THE boyfriend of missing Macclesfield mum Zoe Simpson has gone on TV to tell the nation he believes his partner is still alive despite family and police fears that she was murdered.

Karl Richardson, 33, spoke out in a Granada crime documentary "Case Unsolved" in which he told millions of viewers: "Who says she is dead?

"To me she's just a missing person. Where's the proof that she's dead?

"How can they honestly say that she's dead, that she's been murdered? They don't know this. They know as much as I know."

In the programme, detectives - who believe there is a conspiracy of silence in Macclesfield by witnesses who know what really happened to 24-year-old Zoe - made a fresh appeal for the killer to give himself up almost five years to the day since she vanished without trace.

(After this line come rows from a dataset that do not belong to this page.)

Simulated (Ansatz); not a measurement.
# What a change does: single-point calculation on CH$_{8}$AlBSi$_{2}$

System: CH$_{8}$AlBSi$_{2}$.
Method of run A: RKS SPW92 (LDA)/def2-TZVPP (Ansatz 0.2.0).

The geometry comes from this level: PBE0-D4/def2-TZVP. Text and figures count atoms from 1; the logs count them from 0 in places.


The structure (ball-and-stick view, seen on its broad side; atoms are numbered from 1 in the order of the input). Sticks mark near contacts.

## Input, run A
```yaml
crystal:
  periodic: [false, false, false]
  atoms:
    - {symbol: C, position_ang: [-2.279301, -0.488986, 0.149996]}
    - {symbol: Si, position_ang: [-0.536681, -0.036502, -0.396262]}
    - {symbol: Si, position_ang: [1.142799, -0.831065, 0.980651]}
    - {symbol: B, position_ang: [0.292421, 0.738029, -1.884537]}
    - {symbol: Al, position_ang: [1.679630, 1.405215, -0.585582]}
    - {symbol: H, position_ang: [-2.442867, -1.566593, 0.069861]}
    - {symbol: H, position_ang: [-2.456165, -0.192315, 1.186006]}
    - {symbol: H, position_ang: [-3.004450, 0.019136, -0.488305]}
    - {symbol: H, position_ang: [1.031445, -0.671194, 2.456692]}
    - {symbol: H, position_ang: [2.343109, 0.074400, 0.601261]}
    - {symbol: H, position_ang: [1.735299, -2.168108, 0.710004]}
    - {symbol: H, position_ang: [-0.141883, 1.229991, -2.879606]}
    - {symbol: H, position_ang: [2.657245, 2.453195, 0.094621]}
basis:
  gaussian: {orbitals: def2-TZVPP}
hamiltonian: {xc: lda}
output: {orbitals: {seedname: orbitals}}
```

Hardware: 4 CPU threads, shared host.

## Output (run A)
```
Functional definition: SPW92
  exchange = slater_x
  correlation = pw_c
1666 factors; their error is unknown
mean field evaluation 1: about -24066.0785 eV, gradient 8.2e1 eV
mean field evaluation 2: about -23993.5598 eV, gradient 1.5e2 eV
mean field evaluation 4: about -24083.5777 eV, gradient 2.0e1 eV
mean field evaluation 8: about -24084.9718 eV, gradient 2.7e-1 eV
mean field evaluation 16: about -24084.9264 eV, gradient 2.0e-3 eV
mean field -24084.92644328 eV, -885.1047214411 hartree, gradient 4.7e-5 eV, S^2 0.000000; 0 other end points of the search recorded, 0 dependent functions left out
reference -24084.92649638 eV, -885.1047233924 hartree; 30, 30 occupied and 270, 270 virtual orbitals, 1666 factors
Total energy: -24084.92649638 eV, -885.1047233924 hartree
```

Detective Superintendent Andy Tattersall, who is leading the murder inquiry and who spearheaded an intense investigation within the town, told viewers: "We are convinced that there are people out there, perhaps very close to Zoe, who knows what's happened to her, and where Zoe is.

"We believe she is dead. It's an ongoing murder investigation."

He added: "Zoe has left a mother and a brother and of course two young children. It's now time, it's years on and it's now time that people search their consciences and come forward."

Zoe disappeared with neither money nor belongings in 1996 leaving her two children alone.

She had been living in Longsight with boyfriend Karl with whom she had had a turbulent relationship for ten years.

Zoe's mum Carol said on the programme: "I don't think she's alive. There's no body. This is the worst thing.

"If there was a body we could put an end to everything, and bury her and everything, but there's nothing."

Zoe's brother Tim added: "I accept that she's dead and that's it - but I still want justice.

"I want justice for Zoe and for her children. I want the person that killed her to be brought to justice.

"I want the family to be able to lay her to rest."

Detective Constable Chris Mellors revealed that hopes remained alive to find the killer.

Two years after her disappearance intelligence led police to a scrap yard in Stoke-on-Trent where they carried out a painstaking search of a huge shredder.

They believe the car-crushing machine was used to dispose of Zoe's body.

After sifting through more than two tons of material they found minute items which they believe could help solve the mystery.

DC Mellors said: "There were some finds which even to this date technology cannot yet identify.

"They are such small fragments of material, smaller than a pin-head.

"We will keep possession of these and as technology advances, who knows?"

"Case Unsolved" which goes out over four weeks on Granada at 7.30pm every Tuesday attempts to lift the lid of real life murder mysteries.